55A-3-03. Emergency powers.

(a) In anticipation of or during an emergency defined in subsection (d) of this section, the board of directors of a corporation may:

(1) Modify lines of succession to accommodate the incapacity of any director, officer, employee, or agent; and

(2) Relocate the principal office, designate alternative principal offices or regional offices, or authorize the officers to do so.

(b) During an emergency defined in subsection (d) of this section, unless emergency bylaws provide otherwise:

(1) Notice of a meeting of the board of directors need be given only to those directors it is practicable to reach and may be given in any practicable manner, including by publication and radio; and

(2) One or more officers of the corporation present at a meeting of the board of directors may be deemed to be directors for the meeting, in order of rank and within the same rank in order of seniority, as necessary to achieve a quorum.

(c) Corporate action taken in good faith during an emergency under this section, to further the ordinary affairs of the corporation, binds the corporation and the fact that the action is taken pursuant to this section shall not be used to impose liability on a corporate director, officer, employee, or agent.

(d) An emergency exists for purposes of this section if a natural or man-made disaster impedes the ability of the corporation's board of directors or members to comply with one or more provisions of the corporation's bylaws. (1993, c. 398, s. 1; 2021-162, s. 2(e).)


55A-3-04. Ultra vires.

(a) Except as provided in subsection (b) of this section, the validity of corporate action shall not be challenged on the ground that the corporation lacks or lacked power to act.

(b) A corporation's power to act may be challenged:

(1) In a proceeding by a member or a director against the corporation to enjoin the act;

(2) In a proceeding by the corporation, directly, derivatively, or through a receiver, trustee, or other legal representative, against an incumbent or former director, officer, employee, or agent of the corporation; or

(3) In a proceeding by the Attorney General under G.S. 55A-14-30.

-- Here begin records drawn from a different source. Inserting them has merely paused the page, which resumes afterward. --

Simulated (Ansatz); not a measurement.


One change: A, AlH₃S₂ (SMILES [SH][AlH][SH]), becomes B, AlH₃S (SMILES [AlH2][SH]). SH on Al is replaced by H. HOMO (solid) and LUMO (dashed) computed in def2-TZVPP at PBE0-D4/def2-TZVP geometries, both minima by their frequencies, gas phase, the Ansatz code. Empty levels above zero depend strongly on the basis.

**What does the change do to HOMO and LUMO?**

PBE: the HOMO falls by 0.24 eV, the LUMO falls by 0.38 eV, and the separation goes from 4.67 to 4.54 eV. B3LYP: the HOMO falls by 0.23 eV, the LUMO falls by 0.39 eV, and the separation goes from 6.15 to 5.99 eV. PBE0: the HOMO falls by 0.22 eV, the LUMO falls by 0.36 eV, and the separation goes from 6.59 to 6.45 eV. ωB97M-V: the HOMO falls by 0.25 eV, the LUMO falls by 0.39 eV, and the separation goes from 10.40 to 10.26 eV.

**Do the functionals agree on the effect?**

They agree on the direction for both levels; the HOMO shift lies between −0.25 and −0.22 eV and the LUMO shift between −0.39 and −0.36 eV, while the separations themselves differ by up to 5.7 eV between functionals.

(c) In a proceeding by a member or a director under subdivision (b)(1) of this section to enjoin an unauthorized corporate act, the court may enjoin or set aside the act, if equitable and if all affected persons are parties to the proceeding, and may award damages for loss (other than anticipated profits) suffered by the corporation or another party because of enjoining the unauthorized act. (1955, c. 1230; 1993, c. 398, s. 1.)


55A-3-05. Exercise of corporate franchises not granted.

The Attorney General may upon the Attorney General's own information or upon complaint of a private party bring an action in the name of the State to restrain any person from exercising corporate franchises not granted. (1985 (Reg. Sess., 1986), c. 801, s. 5; 1993, c. 398, s. 1.)


55A-3-06. Special powers; public parks and drives and certain recreational corporations.

Any corporation heretofore or hereafter formed for the purpose of creating and maintaining public parks and drives shall have full power and authority to lay out, manage, and control parks and drives within the State, under any rules and regulations as the corporation may prescribe and shall have power to purchase and hold property and take gifts or donations for such purpose. It may hold property and exercise such powers and trust for any town, city, township, or county, in connection with which the parks and drives shall be maintained. Any city, town, township, or county, holding such property, may vest and transfer the same to any such corporation for the purpose of controlling and maintaining the same as public parks and drives under any regulations and subject to any conditions as may be determined upon by the city, town, township, or county. All such lands as the corporation may acquire shall be held in trust as public parks and drives, and shall be held open to the public under any rules, laws, and regulations as the corporation may adopt through its board of directors, and it shall have power and authority to make and adopt all laws and regulations as it may determine upon for the reasonable management of such parks and drives. The terms "public parks and drives" as used in this section shall be construed so as to include playgrounds, recreational centers, and other recreational activities and facilities which may be provided and established under the sponsorship of any county, city, town, township, or school district in North Carolina and constructed or established with the assistance of the government of the United States or any agency thereof. (1955, c. 1230; 1973, c. 695, s. 9; 1993, c. 398, s. 1.)


55A-3-07. Certain corporations subject to Public Records Act and Open Meetings Law.

Any of the following corporations organized under this Chapter is subject to the Public Records Act (Chapter 132 of the General Statutes) and the Open Meetings Law (Article 33C of Chapter 143 of the General Statutes):

(1) A corporation organized under the terms of any consent decree and final judgment in any civil action calling on a state officer to create the corporation, for the purposes of receipt and distribution of funds allocated to the State of North Carolina to provide economic impact assistance on account of one industry.

(2) A corporation organized upon the request of the State for the sole purpose of financing projects for public use. (1999-2, s. 7; 2001-84, s. 4.)